There is, first, the game Mirror’s Edge would propose itself to be, a first-person parkour escapade through a city overrun by corporate interest. It’s a crunchy, mechanics focused affair sold on the adrenaline rush that is leaping off a rooftop and hitting the ground in an effortlessly smooth, lifesaving roll. Where games such as Assassin’s Creed and Prince of Persia employ parkour as a flashy means to a navigational end, Mirror’s Edge obsesses over the act of putting one foot in front of the other; a roll here, a leap there, each action a purposeful and considered exertion meant to carry you forward as fast as possible with as little surface friction as can be managed.

The precision Mirror’s Edge demands of you in controlling your character’s body is at once overwhelming and exhilarating. I routinely felt as if the game demanded more of me than its simple over/under controls allowed for, but then I would flawlessly string together a series of moves and everything would snap into place. There is a delicate balance struck between contextual automation and player driven navigation in how you traverse the industrial playgrounds that make up Mirror’s Edge’s levels, and more often than not the choice to keep the actual controls simple pays off and helps make for a game that feels both smooth and tactile.

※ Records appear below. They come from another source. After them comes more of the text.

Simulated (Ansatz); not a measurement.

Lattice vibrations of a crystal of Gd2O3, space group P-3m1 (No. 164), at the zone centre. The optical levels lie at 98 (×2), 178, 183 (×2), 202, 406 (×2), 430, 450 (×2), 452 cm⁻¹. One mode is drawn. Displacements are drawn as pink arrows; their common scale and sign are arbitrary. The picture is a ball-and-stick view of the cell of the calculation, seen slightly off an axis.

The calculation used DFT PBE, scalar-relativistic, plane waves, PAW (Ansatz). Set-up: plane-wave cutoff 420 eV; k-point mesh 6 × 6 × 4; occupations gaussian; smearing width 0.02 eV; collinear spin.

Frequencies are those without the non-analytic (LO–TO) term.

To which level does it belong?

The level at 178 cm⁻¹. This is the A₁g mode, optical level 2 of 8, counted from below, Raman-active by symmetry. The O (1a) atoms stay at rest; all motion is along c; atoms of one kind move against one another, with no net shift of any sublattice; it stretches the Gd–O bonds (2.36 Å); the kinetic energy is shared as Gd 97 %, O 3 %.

Problems arise though when Mirror’s Edge’s level designs fail to match the intuitive nature of its controls. There is a distinct visual vocabulary at work in Mirror’s Edge that seeks to clue you in on what can and can’t be climbed, jumped, and run on, familiar objects and situations giving way to habitual movements that streamline the planning phase and keep you moving. But despite what attempts Mirror’s Edge makes to help teach you how to read levels, by and large they remain entirely opaque. I might recognize a piece of geometry, but rarely did that translate into me knowing how to actually use it to move forward, and again and again I would find myself having to slow down and deconstruct a level before I could move forward.

This stop-and-go workaround is certainly functional, but it goes entirely against the way Mirror’s Edge seems designed to be, and how it wants you to play. For a game built with speed and flow as top priorities, Mirror’s Edge does a poor job ensuring you ever make it through a level without needing to first memorize its layout and the sequence of moves needed to successfully navigate it. It’s not impossible to get good at Mirror’s Edge and capitalize on its promises, but doing so requires such an investment of time and energy spent beating yourself against its inscrutable exterior, that it hardly feels worth it. I never expected to reach speedrun level proficiency without putting in the effort, but Mirror’s Edge fails to accommodate for players who fall anywhere outside the hyper dedicated and skilled, without feeling as if that exclusion is an intentional choice. I don’t believe developer DICE wanted Mirror’s Edge to be as hard and frustrating as it ultimately became, but perhaps that is just what happens to games that move as fast and are as demanding as this.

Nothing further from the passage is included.